On Tuesday March 9th, 2021, the Las Vegas Raiders traded offensive tackle Trent Brown back to the New England Patriots—the team they originally signed him from in 2019—in exchange for a 2022 fifth-round pick. Not exactly earth-shattering news, but the move was notable for a few reasons.

1. Because Brown—who has agreed to a new one-year, $11-million-dollar deal in Foxborough—was owed $29.5 million over the next two years as a Raider, proving players are still willing to take a paycut to play for ol’ Billy Boy.

2. Because the move helps to open up $49.3 million in cap space for the Raiders in 2021, not that they'll use it wisely (more on that in just a second.)

3. Because it confirms what we all already sort of knew: That the Raiders’ 2019 offseason, orchestrated by the brain trust of Gruden & Mayock, is perhaps the single worst offseason by any franchise in sports history. Look unto the void and despair.

Brown was the last piece to fall, and now that he has, well, you’re looking at the same tweet we are. Anyone who has ever watched five minutes of SportsCenter on mute at an Applebee’s could have guessed that Antonio Brown and Vontaze Burfict would flame out, but those are just the splashy names. Guys like (Trent) Brown, Williams, and Joyner were supposed to provide the backbone of the team and were paid like it. Now the only time they’ll set foot in Vegas is for a bachelor party.

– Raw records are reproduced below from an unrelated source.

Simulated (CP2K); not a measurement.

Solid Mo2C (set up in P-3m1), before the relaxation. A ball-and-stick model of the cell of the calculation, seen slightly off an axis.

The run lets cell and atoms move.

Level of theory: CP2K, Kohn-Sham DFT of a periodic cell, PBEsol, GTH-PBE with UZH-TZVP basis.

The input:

The precursor to all of this, of course, was the Khalil Mack trade in September of 2018, which laid the groundwork for the front-office idiocy to come. It stripped the roster of its best player and an entire unit of its leader. It gave the Raiders resources to work with, and they were spent just like you would expect a team that calls Las Vegas home to spend them. Now, two years later, the Raiders are left with a handful of skill position players on offense—Carr, Waller, Jacobs—and perilously little else in a division featuring the back-to-back AFC Champs and a Chargers team that appears to have found its quarterback. We can’t believe we’re saying this, but Sin City deserves better . . .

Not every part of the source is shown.